Out of all the criteria for measuring success, the team here at Thunder Funding have whittled the list down to two things: Freight capacities and rates. Because, it’s not about how many trucks you have, how much warehouse space you own, or how many drivers you employ -- it’s about how effectively you’re using these assets. Trucking companies that are successfully utilizing their assets at maximum capacity are able to generate better profits and operating ratios.
Here are some basic tips for how fleets can increase truck productivity:
We’re sure you’ve all heard this broken record: You can’t manage what you don’t measure. Depreciation, fuel, regular maintenance, the cost of accidents -- these are all examples of things you want to measure. Your goal is to determine what your productivity number is for achieving a break-even and for making a profit. Knowing how much each truck is generating and at what cost is critical for determining overall productivity and bottom line contributions.
2. Install A Reliable TMS
A good transportation management system (TMS) helps you properly track and measure your progress. Two pieces of advice for you if you decide to go with a TMS:
a) Try adapting your operating procedures to the TMS instead of adapting the TMS to the current status quo. You may run into resistance when it gets into the hands of IT or operations, but stand firm as getting yourself organized into a solid set of management processes will benefit you immensely in the long term.
b) Consider tying your TMS into electronic logs that will continuously feed live data directly from your trucks. This kind of real-time information is priceless -- trust us.
And, remember: Your TMS can also help you take advantage of fuel discounts by routing trucks to areas with the best fuel prices. For example, instead of fueling up at a truckstop in California along the Arizona border, a driver can head a mere 10 miles into Arizona where fuel could cost a driver up to $.30 per gallon LESS.
3. Understand EACH Truck’s Productivity
One of the quickest ways to improve your bottom line is to increase the productivity of each of your trucks. Consider running each truck on extra shifts or on more days by using extra or part-time drivers. Why? Because when you run a truck on a second shift, all of the fixed cost have already been absorbed by that truck in the first shift.

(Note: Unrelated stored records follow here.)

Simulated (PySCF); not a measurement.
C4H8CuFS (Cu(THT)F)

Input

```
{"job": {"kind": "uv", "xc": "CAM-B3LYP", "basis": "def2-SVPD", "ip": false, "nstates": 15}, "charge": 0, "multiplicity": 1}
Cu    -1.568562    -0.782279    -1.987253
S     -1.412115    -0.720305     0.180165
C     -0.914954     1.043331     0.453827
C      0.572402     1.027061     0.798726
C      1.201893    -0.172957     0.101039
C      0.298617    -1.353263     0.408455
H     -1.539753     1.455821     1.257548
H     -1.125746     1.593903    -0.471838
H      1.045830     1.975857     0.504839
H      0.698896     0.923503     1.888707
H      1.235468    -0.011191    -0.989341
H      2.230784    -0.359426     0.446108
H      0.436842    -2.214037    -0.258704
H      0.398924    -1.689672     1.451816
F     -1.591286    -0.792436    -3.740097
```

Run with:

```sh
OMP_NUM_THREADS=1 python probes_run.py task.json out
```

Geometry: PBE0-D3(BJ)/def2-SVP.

While running a truck on another shift or having more than one driver share the same vehicle isn’t always practical, carriers should still look for other opportunities to maximize revenue. (Check out our free Freight Factoring 101 ebook to learn more about other revenue generating options.)
From a tax perspective, this option could prove useful for two reasons:
a) Every dollar of gross margin earned after your variable expenses like gas, maintenance, repairs, and driver pay, goes straight to the bottom line.
b) If you can successfully operate each truck efficiently over three years and trade it in after you’ve taken the depreciation on it, the truck makes more in after-tax profit.